In the past two weeks, a fight has broken out in the Democratic primaries between John Edwards and Barack Obama (with Paul Krugman and Hillary Clinton playing supporting roles for Edwards) over the best way to effect change. An excerpt from his closing argument in Iowa:
We need a president who will take these powers on and fight to get you your voice back, and your government back. We need a president who is going to fight every day to make sure that all Americans can find good jobs, save for the future, and be guaranteed health care and retirement security. We need a president who is going to lift up the middle class…
None of this is going to be easy. I hear all these candidates talking about how we’re going to bring about the big, bold change that America needs. And I hear some people saying that they think we can sit at a table with drug companies, oil companies and insurance companies, and they will give their power away. That is a fantasy. We have a fight in front of us. We have a fight for the future of this country. And the change we need will not happen easily. We need someone who is going to step into that arena on your behalf, someone who is ready for that fight. [my italics]
Obviously, Edwards has been emphasizing this time around that he is a fighter. He makes clear that he thinks change comes from fighting – that change must be pushed through and forced upon those who would oppose it. He believes the moment for force and fighting is now – in a rhetorical sense at least. The model he looks to is Franklin Delano Roosevelt.
It’s change that won’t just come from more anger at Washington or turning up the heat on Republicans. There’s no shortage of anger and bluster and bitter partisanship out there. We don’t need more heat. We need more light. I’ve learned in my life that you can stand firm in your principles while still reaching out to those who might not always agree with you. And although the Republican operatives in Washington might not be interested in hearing what we have to say, I think Republican and independent voters outside of Washington are. That’s the once-in-a-generation opportunity we have in this election.
For the first time in a long time, we have the chance to build a new majority of not just Democrats, but Independents and Republicans who’ve lost faith in their Washington leaders but want to believe again – who desperately want something new…
n the end, the argument we are having between the candidates in the last seven days is not just about the meaning of change. It’s about the meaning of hope. Some of my opponents appear scornful of the word; they think it speaks of naivete, passivity, and wishful thinking.
But that’s not what hope is. Hope is not blind optimism. It’s not ignoring the enormity of the task before us or the roadblocks that stand in our path. Yes, the lobbyists will fight us. Yes, the Republican attack dogs will go after us in the general election. Yes, the problems of poverty and climate change and failing schools will resist easy repair. I know – I’ve been on the streets, I’ve been in the courts. I’ve watched legislation die because the powerful held sway and good intentions weren’t fortified by political will, and I’ve watched a nation get mislead into war because no one had the judgment or the courage to ask the hard questions before we sent our troops to fight.

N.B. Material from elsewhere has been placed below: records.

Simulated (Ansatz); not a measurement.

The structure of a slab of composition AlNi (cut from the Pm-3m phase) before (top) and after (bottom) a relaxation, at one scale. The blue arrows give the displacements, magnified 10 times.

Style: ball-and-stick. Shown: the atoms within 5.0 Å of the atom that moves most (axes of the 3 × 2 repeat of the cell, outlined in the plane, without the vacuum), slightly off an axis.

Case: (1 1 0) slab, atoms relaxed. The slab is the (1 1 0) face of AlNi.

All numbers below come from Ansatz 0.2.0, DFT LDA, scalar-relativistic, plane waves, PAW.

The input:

But I also know this. I know that hope has been the guiding force behind the most improbable changes this country has ever made. In the face of tyranny, it’s what led a band of colonists to rise up against an Empire. In the face of slavery, it’s what fueled the resistance of the slave and the abolitionist, and what allowed a President to chart a treacherous course to ensure that the nation would not continue half slave and half free. In the face of war and Depression, it’s what led the greatest of generations to free a continent and heal a nation. In the face of oppression, it’s what led young men and women to sit at lunch counters and brave fire hoses and march through the streets of Selma and Montgomery for freedom’s cause. That’s the power of hope – to imagine, and then work for, what had seemed impossible before.
That’s the change we seek. And that’s the change you can stand for in seven days.
It’s a longer excerpt because Obama’s idea is more complex, more subtle. It is to Edwards’s credit that he is able to take complex ideas and boil them down into a simple formula – and it is how he won so many court cases. Obama prefers to make his audience rise to the rhetoric, to make them work to understand him. And it has been a surprisingly effective formula so far.